However, neither Israel nor Judah has truly possessed the land since the time of their respective captivities. Despite some of Judah having returned to the land, ever since the Babylonian captivity, she has only rarely and intermittently held sovereignty over it.
After Judah was taken into captivity, Babylon ruled the Promised Land under Nebuchadnezzar. Babylon later fell to the Medo-Persian Empire, which then became sovereign over Jerusalem and the Promised Land. Because of their vassal status, the Jewish captives that returned from Babylon had to ask permission from Cyrus and Darius, the Persian kings, to rebuild the wall and the Temple. The Jews enjoyed a measure of peace, but their freedom depended on the favor of the ruling Persian emperor.
After Alexander the Great conquered Medo-Persia, the Greeks became the new overseers of the Land of Promise. Jews under the Maccabees gained a measure of independence until Rome took control of the area. Thus, during the time of Christ, Jews lived in the land and even worshipped in the Second Temple, but they did not really possess the land because it was under Roman jurisdiction. Since the collapse of the Roman Empire, notwithstanding some temporary Crusader holdings, the Promised Land has been under the sway of various Arab and Muslim nations—notably the Ottoman Empire—down to modern times.

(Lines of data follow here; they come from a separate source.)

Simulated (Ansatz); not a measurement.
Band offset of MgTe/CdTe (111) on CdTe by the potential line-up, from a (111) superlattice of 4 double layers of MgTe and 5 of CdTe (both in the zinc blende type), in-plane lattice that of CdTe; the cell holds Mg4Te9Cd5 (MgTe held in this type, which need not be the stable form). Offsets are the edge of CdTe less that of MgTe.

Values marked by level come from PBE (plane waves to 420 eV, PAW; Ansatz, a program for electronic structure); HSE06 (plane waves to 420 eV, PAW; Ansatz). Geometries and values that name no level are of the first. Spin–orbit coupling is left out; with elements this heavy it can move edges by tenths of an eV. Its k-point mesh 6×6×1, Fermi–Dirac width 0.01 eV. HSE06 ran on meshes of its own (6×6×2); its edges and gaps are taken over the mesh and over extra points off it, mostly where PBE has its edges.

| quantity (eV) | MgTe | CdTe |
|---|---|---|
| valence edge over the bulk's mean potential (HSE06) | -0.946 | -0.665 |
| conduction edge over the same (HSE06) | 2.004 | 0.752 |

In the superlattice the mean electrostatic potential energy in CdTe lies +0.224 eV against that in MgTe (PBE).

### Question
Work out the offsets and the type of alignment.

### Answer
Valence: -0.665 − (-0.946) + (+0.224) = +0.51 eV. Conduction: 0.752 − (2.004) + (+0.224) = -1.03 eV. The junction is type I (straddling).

Even now, the state of Israel does not control all of the land. Jerusalem is a divided city, and the Israelis have not dared claim all of the Temple Mount for themselves, because they know that it would result in an all-out war with the Muslims. Even though the Jews regained a considerable amount of land when it declared statehood in 1948, gaining even more during the Six Day War, the ownership is endlessly argued. Judah is not truly sovereign yet. It does not yet "possess" the land in the fullest sense of the word.